I want to start this post with a note about a television show that I've been fairly amused with recently -- Leverage. Leverage is a dramatic TV series on TNT and a great example of how a huge chunk of the "TV worth watching" is on the cable networks. I'm no TV critic and I can't say that you'd enjoy the show as much as I have -- that's not really the point of this post. Instead, what I wanted to do was characterize my content viewing process and provide what may be an interesting insight into online versus broadcast use cases.
One aspect of a series, particularly one that has an evolving storyline, is your entry-point -- where did you learn about it, where did you come in, and how long did it take to get you to watch repeated episodes. With Leverage, I actually happened to catch the season premier -- drawn in by a pre-episode advertising blitz and a convenient time that didn't conflict with other shows that I might normally watch. The first episode was amusing -- enough that I thought I might try to watch the show again when it came on. Of course, it's worth noting that the era of planning a schedule around a TV show is long gone.

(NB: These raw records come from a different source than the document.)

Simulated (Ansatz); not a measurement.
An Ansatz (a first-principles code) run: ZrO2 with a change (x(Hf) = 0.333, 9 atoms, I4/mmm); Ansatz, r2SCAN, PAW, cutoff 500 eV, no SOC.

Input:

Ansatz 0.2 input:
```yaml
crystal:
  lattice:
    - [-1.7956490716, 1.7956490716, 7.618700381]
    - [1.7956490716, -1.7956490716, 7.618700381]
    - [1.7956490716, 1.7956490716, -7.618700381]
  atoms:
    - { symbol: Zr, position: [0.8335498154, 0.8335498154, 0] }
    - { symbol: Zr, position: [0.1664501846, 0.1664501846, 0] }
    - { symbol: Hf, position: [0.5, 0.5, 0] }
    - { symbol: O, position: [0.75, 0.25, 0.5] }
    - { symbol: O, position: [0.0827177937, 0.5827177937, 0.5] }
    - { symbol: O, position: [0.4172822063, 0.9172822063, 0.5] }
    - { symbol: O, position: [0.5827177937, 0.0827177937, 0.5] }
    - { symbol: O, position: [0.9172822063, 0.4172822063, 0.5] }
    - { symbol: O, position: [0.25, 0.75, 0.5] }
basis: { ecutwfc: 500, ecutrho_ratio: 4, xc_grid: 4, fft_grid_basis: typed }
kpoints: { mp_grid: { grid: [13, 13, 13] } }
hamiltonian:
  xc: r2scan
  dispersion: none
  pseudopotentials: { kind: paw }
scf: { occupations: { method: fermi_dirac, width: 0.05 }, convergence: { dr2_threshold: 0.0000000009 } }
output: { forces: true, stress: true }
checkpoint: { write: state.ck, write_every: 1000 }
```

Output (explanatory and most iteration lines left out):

Multiple Opportunities to Keep Up With the Current Episode
Now I should preface all of this with, I may be the only person on the planet without a DVR, but I don't have one; so, if I don't catch a show during the window that it was initially broadcast, the most chance that I have to see it is when it is re-screened. This is one thing that the cable networks like USA, TNT, and Sci-fi do well in terms of making their programming much more accessible. By repeatedly broadcasting the week's episode of Monk, Burn Notice, Psych, Leverage, or the Closer, these shows have opened up to me simply by outperforming everything on the other channels. Re-screening won't save a bad show, but it increases the likelihood that I might give it a change.
That being said, I didn't catch another episode of Leverage until the other night when I came across the season finale while flipping through the channels. Once again I found it amusing and I was disappointed that I missed the entire season. Being the resourceful computer guy that I am, I started looking for ways to view the series online. Rather than dwell on the implementation details, let me just say that I found and watched the entire series online. And for those of you that have never watched a TV series by staring at your computer -- it's really not bad. In fact, it's pretty cool and can be even easier than watching it on the entertainment system.
One other aside on this that's probably worth noting is on rights management, broadcasting, and the availability of this content. As a viewer, people inside TNT might argue about the revenue that they lost with me not watching their ad-supported broadcasts, but I missed those. They also might argue that by watching these episodes, they lost some potential revenue from sales of DVDs. However, as a viewer I would counter with a different perspective. With viewing access to the previous series episodes, I was able to immerse myself in the series and become a fan (or at least interested enough to attempt to schedule and watch it when it begins airing again). I've done this with series in the past -- Battlestar Galactica, Dr. Who, Heroes. I also have not bought any broadcast-series DVDs even though I've thought that it might be nice to watch the all of the episodes in Monk and some others. Still, by whetting my taste for this content, I have moved into their broadcast-watching audience (or probably will watch if I'm in front of the TV).
When Online Video Doesn't Work
So here's part of the story that triggered me to write this post. During my efforts to watch the series, I attempted to use the published streaming video approach. My first stop was Hulu.com (in that way, I think that their ad campaign has been effective). Hulu had a listing for Leverage that linked to the TNT web site, so off I went to the TNT site. While I attempted to watch one of the full episodes, I kept having problems with the video -- the site wanted to force me to download a Flip-for-Mac wmv converter plug-in component, but an older version than the one that I already have installed. Sensing that it might be a PC thing, I decided to fire up VMware and attempt to watch in running as a PC -- but it still wanted additional components. I updated Windows, installed Flash, and it still wouldn't work. At that point, I just gave up. Later, while looking at some TNT FAQs, I came across a note that said something like, "sorry, no support for Mac. We can't support DRM using the Mac. Nobody has a Mac anyway, beat it."
In an era of YouTube, when I can go to just about any site and watch streaming video, "Sorry, our online video just doesn't work" just doesn't cut it. To me, the funniest thing about the, "I'm sorry, you've got a Mac. We don't support Mac. Get a real computer," is how dated the message feels. Whether it's iTunes, the iPod, the iPhone or Apple's continuing consumption of PC marketshare, you can't ignore Apple. And while I still come across some web-based services that only work on the PC or with IE, today's web is all about it-just-works interoperability and applications (and organizations) that don't respect that have a growing image problem.